A Sustainable Future for Public Lands Ranchers –
for Wild Horses and Burros Management, Wildlife Eco-systems,
Methane & Greenhouse-Gasses
Problem Definition => Conflict of interest by design
WHOA offers an innovative solution for wild horse management that is feasible for the wild horses, burros, Public Lands Ranchers (Permittee s), the people, the horse industry and, importantly; reduces court actions from all sides by removing the root cause, which is a conflict of interest.
Due to the management plans since 1971, in fact the wild horse is less than worth-less, monetarily speaking, to the Public Lands Rancher (Permittee) vs. the American Public who view them as intrinsically valuable. In order to remove this resultant conflict of interest, the actual monetary value of each wild horse must rise to that of a cow/calf, for the Permittee.
The solution must also feasibly take into account climate change and the fact that both sides of the aisle recognize that creative remedies are needed now*1.
The Permittees must also be paid for improving carbon sequestration on the range and reflectivity/albedo*2 as appropriate, along with working issues of watershed, soil, planting trees, re-seeding, drilling wells, installing windmills for year-round water as needed, for both cattle and wildlife/wild horses.
To wit the Green New Deal from the Democrats and the Green Real Deal from the Republicans also according to the United Nations’ Intergovernmental Panel on Climate Change 12-year ultimatum on climate change.

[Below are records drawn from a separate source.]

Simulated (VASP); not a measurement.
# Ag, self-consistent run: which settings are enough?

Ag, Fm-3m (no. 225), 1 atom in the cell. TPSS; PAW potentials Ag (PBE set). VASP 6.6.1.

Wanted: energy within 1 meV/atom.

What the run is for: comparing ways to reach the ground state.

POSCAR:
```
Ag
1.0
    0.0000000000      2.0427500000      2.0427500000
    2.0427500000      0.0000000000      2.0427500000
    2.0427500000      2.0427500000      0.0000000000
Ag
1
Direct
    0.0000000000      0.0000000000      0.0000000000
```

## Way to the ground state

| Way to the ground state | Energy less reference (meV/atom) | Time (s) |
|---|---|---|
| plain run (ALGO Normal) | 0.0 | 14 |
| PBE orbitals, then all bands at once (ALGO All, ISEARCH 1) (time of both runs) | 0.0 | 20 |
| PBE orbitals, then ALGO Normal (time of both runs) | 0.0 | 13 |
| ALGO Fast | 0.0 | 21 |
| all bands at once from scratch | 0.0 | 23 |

Summary Proposal – End Conflict of Interest – Design Feasible Root Cause Resolution
The BLM has stated to Congress repeatedly that to warehouse a wild horse for its lifetime costs the nation approximately $50,000 each. However, just half of this could be better spent on public lands, paying ranchers for wild horse and burro management by immuno-contraceptive darting once per year, on the range, rather than paying $1000/horse for helicopter round up and $2000/year thereafter in holding. This would end the mounting numbers in long term holding and the $2000/yr. per horse.
Rather than the traditional expensive and dangerous round ups, transport, holding and feeding for 25 years, the Permittee will be paid for the three management items below:
1. Equivalent Payment for Partial Resting of Permit: Similar to farmers being paid to rest their lands, ranchers would count the horses (perform a census*3) and determine if the wild horse number is greater than the Appropriate Management Level (AML)*4. This is called the overage*5. If this overage is significant enough, environmentally speaking, to choose to put less cattle out, then the Permittee will instead be paid the same as cow/calf for the number of horses over AML/overage. Or rather, the number of cattle removed would be equal to the number of wild horses over AML and the rancher will receive an equivalent payment for partial resting of the permit. Hence, the Permittee, the wild horses and the range are all protected and the conflict of interest is removed, when combined with item no. 2 below.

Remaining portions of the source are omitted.